“I’m not paying you today. We got lots of profits and I don’t feel like wasting it on employees.”
They do this with wait servers, cooks, farm hands, and construction people. They also conduct layoffs to create more short term profits
“Thank you for doing the work. It’s done now, so I don’t need it any more, so I won’t be paying you. Also you can’t sue me because you read my magazine once back in the 80s and it’s in the fine print, but here’s a t-shirt with our logo across the front and back, and a commendation on your CV. It says, ‘good worker, no complaints.’ That’s exec talk for, ‘you can screw this guy over without worrying, so go ahead and hire him.’”
As someone chronically Ill, I feel this so hard.
Every minute that I’m not at work I’m dedicating to making sure I’m likely to be well enough for work tomorrow.
I don’t do anything after work without asking “how will this impact my health tomorrow?” and that includes things like not being able to sweep my own floor because I know I need to sweep at work and the nerve damage in my arms won’t let me sweep twice in one day without keeping me up all night in pain, and if I don’t get enough sleep, I’ll get a migraine and won’t be able to physically see anything.
Most of my days off are spent in agony trying to restore myself and desperately trying to reset my house and home life so I can keep up with work, without overdoing it on Sunday and making myself sick for Monday.
So yeah, on the one day a month where I wake up for work and I don’t throw up or almost shit myself, and my heart rate is doing what it’s supposed to do, and I can see and hear and feel my feet… The temptation to “call in healthy”, so I can actually have a day off to enjoy myself for the first time in over a month is really hard to ignore.
I actually did that this week because Wednesday was my birthday, I went to work, it was a “bad workable day” (vs a “good workable day” or a “bad unworkable day”) and Thursday I woke up feeling really good, I only had a 2 hour shift and it was just admin so I took my first sick day in 6 months and used it to do all my linens and towel laundry. It felt like a proper day off because I was healthy enough to get stuff done for myself, without being in pain or having to stop to run to the bathroom or let my heart calm down, or give up on folding because I can’t feel my arms.

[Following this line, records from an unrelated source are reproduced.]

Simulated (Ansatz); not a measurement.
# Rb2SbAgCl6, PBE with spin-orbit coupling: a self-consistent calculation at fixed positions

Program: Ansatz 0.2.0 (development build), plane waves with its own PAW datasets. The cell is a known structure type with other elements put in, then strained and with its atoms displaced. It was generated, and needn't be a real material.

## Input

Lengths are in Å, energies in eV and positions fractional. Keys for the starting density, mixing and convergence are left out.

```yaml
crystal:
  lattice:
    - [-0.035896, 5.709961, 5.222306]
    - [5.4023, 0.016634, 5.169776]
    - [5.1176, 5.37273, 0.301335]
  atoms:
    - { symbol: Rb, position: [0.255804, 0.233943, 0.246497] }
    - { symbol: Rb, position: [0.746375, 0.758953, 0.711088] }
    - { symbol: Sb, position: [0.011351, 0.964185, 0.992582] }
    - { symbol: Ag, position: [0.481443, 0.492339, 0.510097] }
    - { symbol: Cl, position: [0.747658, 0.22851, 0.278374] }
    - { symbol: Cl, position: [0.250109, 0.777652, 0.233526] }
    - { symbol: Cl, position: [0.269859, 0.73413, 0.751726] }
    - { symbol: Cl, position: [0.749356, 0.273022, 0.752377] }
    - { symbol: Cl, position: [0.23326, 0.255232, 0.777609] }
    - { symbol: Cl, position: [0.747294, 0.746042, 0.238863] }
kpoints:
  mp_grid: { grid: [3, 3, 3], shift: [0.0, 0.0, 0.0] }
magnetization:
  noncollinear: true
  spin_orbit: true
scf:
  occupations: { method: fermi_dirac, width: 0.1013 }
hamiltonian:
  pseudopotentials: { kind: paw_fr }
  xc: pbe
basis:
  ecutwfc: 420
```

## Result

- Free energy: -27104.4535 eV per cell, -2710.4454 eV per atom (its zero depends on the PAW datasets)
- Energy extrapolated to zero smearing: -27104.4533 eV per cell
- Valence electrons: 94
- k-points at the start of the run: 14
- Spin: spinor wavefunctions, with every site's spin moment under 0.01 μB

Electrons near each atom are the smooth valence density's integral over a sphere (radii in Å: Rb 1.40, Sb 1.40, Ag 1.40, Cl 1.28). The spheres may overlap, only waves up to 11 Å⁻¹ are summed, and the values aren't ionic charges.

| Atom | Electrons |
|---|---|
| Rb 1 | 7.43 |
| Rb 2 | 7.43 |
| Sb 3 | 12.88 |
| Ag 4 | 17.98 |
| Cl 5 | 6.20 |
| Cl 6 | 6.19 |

I can’t do that every time I want or even need to though. My bank account is really good at forcing me to go to work, healthy, half dead, or heaving. Chronic illness is expensive, and some days trying to keep up with work feels like it costs my health more than not working. but sadly not working is not an option for me, because I’m capable of work, so I must. (and continue to push my gov for universal basic income)
For context as to how working while disabled messes you up. I got hit by a truck on the way to work last year, I got to the office and used their first aid kit to patch myself up. Booked a doctors appointment, told my boss I’d be leaving early, then kept working until my appointment.
My boss was fine with this, and then someone on reddit posted a photo of the crash and my boss saw, they realised when I said “I was hit by a truck” what I meant was “I was hit by a truck”
When asked how I was feeling, and reporting “no different to usual” my boss sent me to the ER because they thought I had a concussion and was acting confused. ER checked me out, dislocated shoulder and wrist, soft tissue damage here and there, but otherwise nothing major or serious or nothing I don’t already deal with on a daily basis. I went back to finish my shift and my boss asked what I was doing working after I’d been hit by a truck.
I feel exactly the same level of pain today as I do every other day. If I take today off because this level of pain is apparently unworkable, it’s a slippery slope, eventually I’m going to have to come back to work despite being in this exact same level of pain. This is my baseline, now I can truly compare it to being hit by a truck.
I used to be on a pension, I wanted to work because I wanted purpose in the neo-liberal hell scape of my society. but my mental health was too shot because of this deep rooted idea that I deserved rest just for being in any level of pain that was out of the ordinary, and subconsciously I would talk myself out of doing anything because I deeply believed I shouldn’t have to.
But I don’t have that luxury, my ordinary will always be “hit by a truck” level, so right now I either learn how to consistently work through it, or drop dead broke and homeless.
Company i work for kinda has that. We can call in without a reason but the time lost is deducted from a set amount of hours allocated for such things. It is set up so that even if you show up aminute late, the deduction is an hour from your “bank”
I was with you until the minute late thing. That’s crap. Grace period?
Not that I try to be late, I’m 99% early. But I’d be ticked to lose an hour because of couple minutes late on a bad morning. Though I guess some people may need that painful motivation to not abuse the system.
I call that: “I’m not coming in today.” That’s all you need to do.
If someone requests PTO, I don’t ask questions unless it’s literally in the day of or the next day.
I’ve been at companies with generic PTO and companies with explicit sick leave which is considered additional to PTO.
The theory of sick leave is that people with serious or chronic illnesses need that additional time and shouldn’t be compelled to come in at the expense of their long term well being. Also, if you’ve got the flu, don’t show up and spread it around just have some extra days to get better.
If you want to get ideological about it, this is the nut of the whole “From each according to their ability, to each according to their need” thing the 19th century leftists were talking about. I do get the broader argument that we should just have more PTO generally speaking, shorter work days and work weeks, and more time for ourselves and our loved ones. But I think segregating out “sick leave” specifically for people who need additional time to recover form illness is generally better policy than handing someone a (often smaller and stingier) set of generic PTO and telling them to spend it on the worst days of their life.
You should read these memes slower so you can pay attention more. This meme is about calling in healthy on the day of. People don’t know if they’re going to be healthy in two days. So your comment has the opposite meaning of the one intended. You’re saying you do ask questions if someone asks for time off on the day, and therefore that you’re a restrictive boss who wouldn’t allow this meme.